The disclosed technology relates a composition for use in molding or extruding plastic products, where the composition includes a liquid carrier and a destabilizer.
In another aspect of the disclosed technology, the composition further includes an optical brightener.
In another aspect of the disclosed technology, the destabilizer includes TIMEPLAST™.
In another aspect of the disclosed technology, the liquid carrier includes cottonseed oil.
In another aspect of the disclosed technology, the composition further includes an additive that facilitates combining of the liquid carrier and the destabilizer.
In another aspect of the disclosed technology, the composition further includes pigment.
In another aspect of the disclosed technology, the optical brightener is configured to fluoresce when exposed to ultraviolet light.
In another aspect of the disclosed technology, the destabilizer is configured to cause a decrease in the molecular weight of a polymer.
In another aspect of the disclosed technology, a liquid colorant for use in manufacturing plastics includes a destabilizer, a liquid carrier, and pigment.
In another aspect of the disclosed technology, the destabilizer includes TIMEPLAST™.
In another aspect of the disclosed technology, the liquid carrier includes cottonseed oil.
In another aspect of the disclosed technology, the composition further includes an additive that facilitates combining of the liquid carrier and the destabilizer.
In another aspect of the disclosed technology, the destabilizer is configured to cause a decrease in the molecular weight of a polymer.
In another aspect of the disclosed technology, a method of molding or extruding plastic parts includes providing a quantity of destabilizer; providing a quantity of liquid carrier; combining the destabilizer and the liquid carrier to produce a composition; and adding the composition to thermoplastic resin in the course of molding or extrusion.

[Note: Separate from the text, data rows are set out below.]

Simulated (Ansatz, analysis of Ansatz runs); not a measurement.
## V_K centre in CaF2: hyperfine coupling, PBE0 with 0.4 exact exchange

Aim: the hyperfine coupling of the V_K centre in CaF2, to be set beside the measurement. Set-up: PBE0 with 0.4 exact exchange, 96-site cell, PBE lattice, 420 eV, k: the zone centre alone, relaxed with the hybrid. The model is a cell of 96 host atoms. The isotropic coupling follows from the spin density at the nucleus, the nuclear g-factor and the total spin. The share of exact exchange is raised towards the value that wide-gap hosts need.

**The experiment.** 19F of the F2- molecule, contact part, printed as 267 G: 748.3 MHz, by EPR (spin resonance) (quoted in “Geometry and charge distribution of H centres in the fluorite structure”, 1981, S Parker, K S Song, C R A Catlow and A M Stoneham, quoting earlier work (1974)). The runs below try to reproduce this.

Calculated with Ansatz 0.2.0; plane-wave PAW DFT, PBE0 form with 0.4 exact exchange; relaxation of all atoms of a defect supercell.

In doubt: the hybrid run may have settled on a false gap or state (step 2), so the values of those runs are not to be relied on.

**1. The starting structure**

In another aspect of the disclosed technology, the method further includes providing an optical brightener; and combining the destabilizer, the liquid carrier, and the optical brightener to produce the composition.
In another aspect of the disclosed technology, the method further includes providing an additive that facilitates combining the liquid carrier and the destabilizer; and combining the destabilizer, the liquid carrier, the optical brightener, and the additive to produce the composition.
In another aspect of the disclosed technology, the destabilizer includes TIMEPLAST™.
In another aspect of the disclosed technology, the liquid carrier includes cottonseed oil.
In another aspect of the disclosed technology, the optical brightener is configured to fluoresce when exposed to ultraviolet light.
In another aspect of the disclosed technology, the destabilizer is configured to cause a decrease in the molecular weight of a polymer.
In another aspect of the disclosed technology, the method further includes providing pigment; and combining the destabilizer, the liquid carrier, and the pigment to produce the composition, wherein the composition is a liquid colorant.
In another aspect of the disclosed technology, a method of molding or extruding plastic parts includes the steps of providing a collection of pigments in powder form, providing a quantity of cottonseed oil, providing a quantity of destabilizer, and creating a plurality of single pigment dispersions each in a cottonseed oil carrier, the cottonseed oil carrier including the cottonseed oil and the destabilizer. The method further includes blending selected ones of the single pigment dispersions to create a blend of a desired color shade, milling the blend, and adding the blend to thermoplastic resin in the course of molding or extrusion.
In another aspect of the disclosed technology, the pigment in each of the dispersions includes from about 50% to about 70% by weight of the dispersion.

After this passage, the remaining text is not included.